The first season of Stranger Things came as a total surprise. Although that wasn’t the only great thing about it, the unexpectedness did make all of its other appealing qualities — the ‘80s-soaked production values, its excellent cast of young newcomers, the unbearable tragedy of Barb — that much more pronounced. It was great television, and the fact that it felt so under the radar — for a week or two, at least — made it even greater.
The second season of Stranger Things, created by the no-longer-unknown Matt and Ross Duffer, obviously doesn’t have the same out-of-nowhere quality working in its favor. Given the omnipresence of the Stranger Things kids, the internet’s fixation on spoilers, the trailers that sparked internet freak-outs, the existence of Stranger Things–inspired bars, and the fact that it’s impossible to enter a Halloween store right now without being encouraged to dress up as Eleven, there’s no way to avoid knowing that Stranger Things 2 arrives on Netflix this Friday. With this much monstrous hype surrounding America’s favorite Demogorgon drama, is it even possible for it to live up to expectations?
It’s my pleasure to inform you that the answer is yes, it does live up to expectations. It might even exceed them. Though it takes two or three episodes for the various story lines to fully kick into gear, Stranger Things 2 is a suspenseful, thoroughly satisfying follow-up that goes to emotionally deeper places than its predecessor did. In a way, it’s even a surprise of sorts: When a second season was announced all the way back in August 2016, I’m not sure that anyone expected it to be this good.

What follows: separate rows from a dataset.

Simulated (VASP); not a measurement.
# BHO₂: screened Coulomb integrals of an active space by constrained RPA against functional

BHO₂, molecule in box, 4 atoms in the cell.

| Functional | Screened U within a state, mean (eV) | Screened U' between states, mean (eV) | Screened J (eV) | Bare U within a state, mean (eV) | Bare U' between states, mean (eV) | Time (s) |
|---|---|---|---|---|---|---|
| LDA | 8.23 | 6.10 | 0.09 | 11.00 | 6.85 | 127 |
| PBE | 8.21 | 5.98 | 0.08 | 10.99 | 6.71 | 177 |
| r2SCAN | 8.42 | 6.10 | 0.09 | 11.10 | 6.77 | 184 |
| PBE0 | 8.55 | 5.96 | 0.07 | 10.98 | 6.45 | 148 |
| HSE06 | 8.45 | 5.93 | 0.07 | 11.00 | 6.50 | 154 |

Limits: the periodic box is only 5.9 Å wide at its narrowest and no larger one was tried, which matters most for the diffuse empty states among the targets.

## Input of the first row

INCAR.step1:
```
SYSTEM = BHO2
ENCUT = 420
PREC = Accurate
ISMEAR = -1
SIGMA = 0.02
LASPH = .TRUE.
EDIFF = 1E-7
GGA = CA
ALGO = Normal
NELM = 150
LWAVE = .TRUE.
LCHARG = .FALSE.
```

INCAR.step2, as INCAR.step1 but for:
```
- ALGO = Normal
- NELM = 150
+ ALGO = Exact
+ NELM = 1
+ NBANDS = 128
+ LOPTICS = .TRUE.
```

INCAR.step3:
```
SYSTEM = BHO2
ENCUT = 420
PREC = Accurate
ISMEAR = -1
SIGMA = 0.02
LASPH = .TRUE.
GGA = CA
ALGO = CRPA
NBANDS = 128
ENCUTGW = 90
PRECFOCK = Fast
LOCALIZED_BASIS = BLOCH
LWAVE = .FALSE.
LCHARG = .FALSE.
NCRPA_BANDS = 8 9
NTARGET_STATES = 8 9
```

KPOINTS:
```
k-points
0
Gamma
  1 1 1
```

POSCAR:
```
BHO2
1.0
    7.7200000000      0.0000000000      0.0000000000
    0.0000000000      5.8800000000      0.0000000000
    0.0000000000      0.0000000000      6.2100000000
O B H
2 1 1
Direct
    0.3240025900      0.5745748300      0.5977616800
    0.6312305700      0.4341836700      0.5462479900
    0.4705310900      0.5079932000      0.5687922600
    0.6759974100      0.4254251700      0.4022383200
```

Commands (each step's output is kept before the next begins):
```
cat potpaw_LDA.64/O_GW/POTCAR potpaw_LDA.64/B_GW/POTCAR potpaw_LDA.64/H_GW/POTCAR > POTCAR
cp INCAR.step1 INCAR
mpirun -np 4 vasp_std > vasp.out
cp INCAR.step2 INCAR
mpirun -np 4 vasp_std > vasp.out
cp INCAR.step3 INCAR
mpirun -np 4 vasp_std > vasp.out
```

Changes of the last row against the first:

Stranger Things 2 works with many of the same basic materials as the first season. Set in October 1984, roughly a year after the events of season one, the series once again forces its preteen protagonists to work together to combat an insidious force of evil. Like its predecessor, it overtly pays homage to the popular movies of the era including, E.T., Poltergeist, Aliens, and a Nightmare on Elm Street, but also Ghostbusters, the John Hughes teen movies, and, perhaps most explicitly, Gremlins and The Goonies. The central cast members are back and doing even more affecting work than they did the first time around. The production design and the music — Kyle Dixon and Michael Stein are again responsible for the score — continue to evoke the period in ways that make the show a glorious blast of nostalgia, but without preventing it from standing as a compelling work of contemporary sci-fi–horror in its own right.
Meanwhile, the scope of the storytelling broadens and becomes more ambitious, which reflects both a heftier budget — according to Variety, each episode of season two cost around $8 million to make, an increase over season one’s $6 million per episode — and the sequel-making impulse to go bigger during round two. In that spirit, the first episode opens with an action sequence that announces Stranger Things will go to places far beyond what we saw in the first season. That introduction is also so out of character with what came before it and nearly all of what comes afterward, I thought I had inadvertently clicked on the wrong Netflix show.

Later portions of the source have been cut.